I agreed, I like these patterns but I never encourage anyone to start with these patterns, First build a simple monolith to handle the situation, if there is a hard problem then and only then these should be applied, But these days I am seeing quite opposite though, I don't see enough evidence to start with these patterns and always use them as rule of thumb .
There's no question that it adds complexity, but I wouldn't agree that it adds a "huge amount." The Saga Pattern is actually very straightforward.
But as with anything, the question is "is this complexity worth the price you pay for it?" For me, given the advantages that microservices offer in many contexts, I find that using the Saga Pattern to maintain consistent state is totally worth it. But that won't be true for everybody in every situation.
Any library/SDK that allows you to implement these patterns should have sufficient testing scaffolding available as well. We use MassTransit for a large, distributed .NET Core + RabbitMQ service layer and unit tests are no more trouble than they usually are with the build in Bus and Consumer test harnesses.
Yes, this is an all but solved problem. Sagas handle this as gracefully as you can in a distributed transaction, and with even a modicum of foresight a lot of these problems can be avoided.
Do sagas help with rolling back in response to errors? This seems like the nastiest aspect of any distributed transaction approach: step A succeeds, step B succeeds, step C fails, call to rollback A and B fails... and now?
Or you do a two-phase commit: A, B, and C tentatively succeed, but then one of the commit calls fails, and now?
It seems like inconsistencies are inevitable no matter what you do.
The post you're replying to does list compensating transactions (a form of rollback)
One gotcha that is not covered by Sagas (I could be wrong) is when one or many of the network paths involved in the distributed tx become unreachable (network partition event) and you have no idea of the state of that part of the tx. Do you re-try that part and risk sending the same instruction twice (ok in some cases but not all) vs risk of having sent no instruction? If I had to implement a distributed tx I would first verify my mental model using TLA+ and use a (persistent) transactional messaging system with at-least-once delivery as the backbone, and make other accommodations for such scenarios.
Do you re-try that part and risk sending the same instruction twice (ok in some cases but not all) vs risk of having sent no instruction?
If you can make your compensating action idempotent, then yes, you can just keep retrying it. If it can't be made so for whatever reason, then a failure at that point demands manual intervention.

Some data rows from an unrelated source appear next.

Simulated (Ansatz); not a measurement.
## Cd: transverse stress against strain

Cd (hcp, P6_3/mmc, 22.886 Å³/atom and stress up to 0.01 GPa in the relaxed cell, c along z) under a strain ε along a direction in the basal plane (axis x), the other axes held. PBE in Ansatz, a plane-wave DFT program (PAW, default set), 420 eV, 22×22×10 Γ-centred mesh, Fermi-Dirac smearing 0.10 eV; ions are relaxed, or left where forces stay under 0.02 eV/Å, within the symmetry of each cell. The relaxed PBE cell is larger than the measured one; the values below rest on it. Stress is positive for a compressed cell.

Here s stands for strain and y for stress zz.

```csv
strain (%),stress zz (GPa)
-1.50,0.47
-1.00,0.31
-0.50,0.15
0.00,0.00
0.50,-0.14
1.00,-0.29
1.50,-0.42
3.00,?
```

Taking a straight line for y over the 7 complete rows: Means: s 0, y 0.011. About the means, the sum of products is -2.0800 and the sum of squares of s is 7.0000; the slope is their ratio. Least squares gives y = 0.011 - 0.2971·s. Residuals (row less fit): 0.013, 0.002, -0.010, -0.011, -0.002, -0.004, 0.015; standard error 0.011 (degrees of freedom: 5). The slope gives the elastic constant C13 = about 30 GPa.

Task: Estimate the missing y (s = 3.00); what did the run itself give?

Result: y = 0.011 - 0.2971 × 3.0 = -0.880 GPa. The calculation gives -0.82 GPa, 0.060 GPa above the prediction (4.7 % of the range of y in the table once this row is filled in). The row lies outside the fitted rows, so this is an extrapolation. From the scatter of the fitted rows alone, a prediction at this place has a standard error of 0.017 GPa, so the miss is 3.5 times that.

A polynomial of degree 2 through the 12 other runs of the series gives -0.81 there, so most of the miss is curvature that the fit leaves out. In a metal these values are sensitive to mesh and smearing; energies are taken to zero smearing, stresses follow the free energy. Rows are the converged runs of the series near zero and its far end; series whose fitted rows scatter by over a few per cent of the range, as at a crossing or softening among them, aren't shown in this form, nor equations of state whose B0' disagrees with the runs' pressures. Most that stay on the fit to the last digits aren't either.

I suppose redundant communication channels (that go over different network modalities, e.g, data center native, satellite, 5G, etc) can be used to recover from network partition. Still, having a protocol with at-least-once delivery guarantee is important as it assures that no messages are lost due to unexpected crash of sender/caller or receiver/callee.
It seems like inconsistencies are inevitable no matter what you do.
At some level, barring guaranteed message delivery (which is effectively non-existent in any distributed system) you always reach a level where you can't guarantee consistency. It's the Byzantine General's Problem, basically.
But based on empirical evidence, you can work out that a certain measure of effort dedicated to fault tolerance will yield correct results in X% of cases, and you can tune the value of X based on how much time/energy/money/effort you're willing to expend... up to a point.
Accounting has been doing that for centuries already, so it's not new by any means. It's also not free, it imposes severe restrictions on your system's architecture and the kinds of problems it can solve.